As shown above, he pulls the ball 40+%. In today’s game, players are required to spray the ball more than ever before. However, it does seem like Downs has actively worked on this. Comparing 2018 and 2019 spray charts it looks like he is using more of the field.
Both concerns warrant watching closely as he progresses in 2021 because they will likely dictate what his hit tool can be. If he continues to use more of the field and improves his already good approach at the plate, his hit tool could improve.
Power – 40/50
Standing at 5’11 with a lean build, Jeter Downs uses his quick hands, solid barrel control, and steep bat path to tap into more power than you would expect. He hits the ball hard, and in the air frequently, evidenced by his fly ball rate above 50% at every level. In 2019 he showed off the power with 24 home runs and .526 SLG. As stated earlier, the majority of the hits are coming from the pull side, with exactly 1 oppo taco pre-2019. In 2019 he started to display the ability to hit with more power to all parts of the field and ended with 6 of his home runs were to the opposite part of the field.
This improvement appears to have continued at the Alt site.
He may never become a slugger to all fields, but his deceptive power will lead to a healthy number of home runs to the pull side, with the occasional home run to opposite field sprinkled in.
Speed – 50/50
Downs does not possess special speed. In fact, it is very average. However, his speed plays up because of a high baseball IQ. He has 69 career stolen bases out of 92 attempts, which sounds great, unfortunately, he is unlikely to continue to post 20+ steals a year. He will never be a burner, but he will continue to be an efficient base runner, swiping bags as the opportunity presents itself.
Field – 50/50 | ARM – 55/55
Drafted as a SS, Jeter Downs has played the majority of his innings there, but he has bounced between 2B and SS. With a quick first step, good hands, strong instincts, and good arm strength Downs can play a serviceable shortstop. However, his future home is likely to be 2B. Outside of the Xander Bogaerts sized roadblock in Boston, his range leaves a bit to be desired. His work ethic and instincts could lead to some UTIL time, but he is on track to play an average everyday second base for Boston in the semi-near future.
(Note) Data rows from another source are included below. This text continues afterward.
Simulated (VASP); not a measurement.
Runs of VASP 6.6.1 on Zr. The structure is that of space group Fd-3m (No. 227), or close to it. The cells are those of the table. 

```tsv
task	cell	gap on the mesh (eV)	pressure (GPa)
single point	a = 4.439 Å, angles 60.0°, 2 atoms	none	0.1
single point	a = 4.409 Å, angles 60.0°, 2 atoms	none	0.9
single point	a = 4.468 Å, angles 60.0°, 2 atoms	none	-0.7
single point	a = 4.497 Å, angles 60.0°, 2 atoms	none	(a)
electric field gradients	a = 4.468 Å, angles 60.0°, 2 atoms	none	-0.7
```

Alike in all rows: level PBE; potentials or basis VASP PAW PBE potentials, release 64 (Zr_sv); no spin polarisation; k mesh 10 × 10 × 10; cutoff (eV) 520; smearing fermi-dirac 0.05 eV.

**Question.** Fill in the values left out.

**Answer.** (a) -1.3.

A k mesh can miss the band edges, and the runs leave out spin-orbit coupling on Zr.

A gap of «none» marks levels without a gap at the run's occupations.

Jeter Downs has taken an eventful journey to Boston, but Fenway may be one of the better ballparks for Downs. His pull-heavy approach will make the green monster Downs’ new best friend. He does not have any single standout tool, but he has a strong well-rounded profile with strengths on both sides of the ball. He has shown a level of work ethic and intelligence that coaches dream of meaning he is likely to continue trending in a positive direction. As his hit tool progresses, he can become an average everyday starter with the chance to be an all-star second baseman. He will hit for average, steal some bags, draw a healthy number of walks, and put more than a few balls over the outfield fence. 2021 will be a big year for his development and It will be exciting not only for the organization but the fan base as well to see what type of player he can become.